ArchiveBox / ArchiveBox

🗃 Open source self-hosted web archiving. Takes URLs/browser history/bookmarks/Pocket/Pinboard/etc., saves HTML, JS, PDFs, media, and more...
https://archivebox.io
MIT License
21.04k stars 1.12k forks source link

Feature Request: Add SingleFile CLI option to fire scroll event and load deferred images to better support WeChat archiving #318

Open KagurazakaShirosatosu opened 4 years ago

KagurazakaShirosatosu commented 4 years ago

Type

What is the problem that your feature request solves

I archived a page form Wechat Open Platform (such as https://mp.weixin.qq.com/s/ri4nDgPQo4OVWaIWG9EQZA) but I found that all images on the page can't be archived. (https://archive.sager.wang/archive/1580637904/mp.weixin.qq.com/s/ri4nDgPQo4OVWaIWG9EQZA.html)

and the title also show "Unable to detect page title" in index of the archive box.

WeChat is the biggest IM in China and it has the strictest censor there. So I am hopping archive box can archive the page with images.

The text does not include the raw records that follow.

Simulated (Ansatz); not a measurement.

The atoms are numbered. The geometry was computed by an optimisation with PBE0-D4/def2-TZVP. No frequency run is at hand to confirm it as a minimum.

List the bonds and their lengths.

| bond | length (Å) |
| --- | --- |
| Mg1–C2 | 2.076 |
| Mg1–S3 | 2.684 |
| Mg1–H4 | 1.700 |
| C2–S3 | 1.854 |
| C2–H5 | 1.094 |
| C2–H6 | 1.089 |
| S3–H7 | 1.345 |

I am sorry for my bad English :-)

Describe the ideal specific solution you'd want, and whether it fits into any broader scope of changes

I hope archive box can archive the page (with images) from Wechat Open Platform.

What hacks or alternative solutions have you tried to solve the problem?

archive.is can archive the page from wechat open platform with images.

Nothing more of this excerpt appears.